Thursday, October 31, 2013

Here

These past few weeks have become valuable to you in ways you'd never have suspected, all because of the bureaucratic need to plan for courses to be offered in 2014.  Because of your areas of interest, most of the courses, by their inherent nature, will involve books you've read many more times than once, including some you refer to for one reason or another with some regularity.

Thinking about which books to assign is of a piece with asking yourself who among your friends are you going to invite to classes as a guest speaker, to open up and lay bare secrets, prejudices, attitudes, and feelings.

After the courses are designed, submitted, chosen, set in the academic equivalent of cement, the first round of concern arrives.  To be a proper guide, you must break the trail for the students, but given all you have had to learn and have come to learn because of your students, you realize the effect the need to stay out ahead, asking intriguing and probing questions uppermost in your mind.

Thus your awareness that a dear old pal, someone almost up to the level of your two dearest, Barnaby Conrad, and Digby Wolfe.  This of course is your old pal from mythology, the King of Corinth, one Sisyphus.

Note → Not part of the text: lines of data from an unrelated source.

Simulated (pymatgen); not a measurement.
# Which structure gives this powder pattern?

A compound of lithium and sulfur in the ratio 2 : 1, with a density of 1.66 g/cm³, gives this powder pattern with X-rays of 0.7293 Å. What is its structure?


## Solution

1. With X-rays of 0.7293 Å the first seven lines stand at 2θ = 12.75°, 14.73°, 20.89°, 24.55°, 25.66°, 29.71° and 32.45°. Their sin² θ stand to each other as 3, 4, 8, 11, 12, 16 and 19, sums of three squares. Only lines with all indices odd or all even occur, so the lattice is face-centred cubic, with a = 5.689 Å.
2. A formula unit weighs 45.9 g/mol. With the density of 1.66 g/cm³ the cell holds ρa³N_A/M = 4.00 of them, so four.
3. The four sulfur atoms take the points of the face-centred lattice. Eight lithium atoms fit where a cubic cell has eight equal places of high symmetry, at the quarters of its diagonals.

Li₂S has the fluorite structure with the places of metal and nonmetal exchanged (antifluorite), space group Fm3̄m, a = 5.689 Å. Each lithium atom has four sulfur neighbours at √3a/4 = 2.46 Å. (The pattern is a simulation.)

Depending on where you begin telling his story, he was not a man for whom it was easy to root.  But after Zeus rendered an eternal punishment upon him, and you began to see the consequences of that punishment, he began to grow in your list of memorable characters, individuals who transcend ordinary dramatic fate.  Because of some early jobs you've had in your lifetime, you found great ease in identifying with the sense of eternal boredom to which Sisyphus was subjected.  

However mendacious, greedy, and disrespectful he was, depending on which myth you consulted to delve his background, you couldn't help a growing sense of relationship.  This was borne home even more after you'd imagined individuals you for some reason or another disliked in his place, portraying him in the cosmic movies, only to discover this personal revenge fantasy of yours was pulling the rug from under your attitude by causing you to sympathize with the Sisyphus surrogates.

In time, you even began to imagine these individuals learning from their punishment, petitioning Zeus for forgiveness, even to the point of wishing to go forth for eternity, doing things for the benefit of humanity.  Under these circumstances, how easy it became to see Zeus' intransigence as the greater cosmic uproar, even applying your own Marxist theories about the oppression of the working classes by those in power.

How easy it was, after a time, to see King Sisyphus at his humiliating task, become a metaphor for your own experiences with learning.  The matter struck home this evening during the exchange of a few messages this evening related to how many times you need to write a thing to get it's attention, cause it in some way to fit the container you have fit for it.

Of course that was one of the first things that had to go.  You came to understand that you had better experiences with allowing ideas to tell you which form they wished to assume.  You could relate to this from even the briefest experiences you'd had with attempting to fit the idea of you as an individual into a doctor or lawyer or engineer container, none of which you were suited for.

Even though accident played an important role in your arrival at the things you do with any measure of ease and effect, there often danced about you the specter of greater accident, where you were promoted beyond what you wished to do, causing you once again to identify with Bad King Sisyphus when you hankered more toward Good King Wenceslaus or even better, a person who spent much of his time writing things, then finding ways to edit the nonsense and boredom out of them.

Sometimes, recasting a project reminded you of Sisyphus.  You experienced again the sense of pushing a rock of words up to some summit of expectation.  For a few moments, you had the opportunity to remove the puerile, the boring, the nonsensical before sending the rock in a rolling careen of its own momentum.  Often enough in such moments, the things you removed caused the rock to disappear, leaving you bewildered, desperate for something to substitute.

You've reread Albert Camus' essay on the myth of Sisyphus often enough to gain a handhold on the argument that Sisyphus had finally found his work, was enjoying the work and the ways he was able to come at it.

Many of your friends are more prolific than you, in turn more serious and funny than you to the point where you have accepted the need to remove even these qualities as something within your control.

At one stage in your coming to terms with who you are, what you do, and how you accomplish it, you were led to believe you would experience degrees of success, whatever that might mean, and satisfaction, whatever that might mean, after you had written a million words.

By any accounts, you have published more than a million words yet you are still alert for signs of success, satisfaction, or ability.  Not long ago, you wrote a letter of recommendation for a nineteen-year-old student, seeking permission to transfer to the college within the university where you teach.  The letter, addressed to the dean, said of the student that you wished you'd had her handle on craft when you'd been her age.  That seemed to require for a time a qualifier.  If you'd had her handle on craft at her age, by now, you'd be doing something quite remarkable.  What, for instance?  You shall never know.  What you do know is that having however precarious a handle at age nineteen you had, it got you here.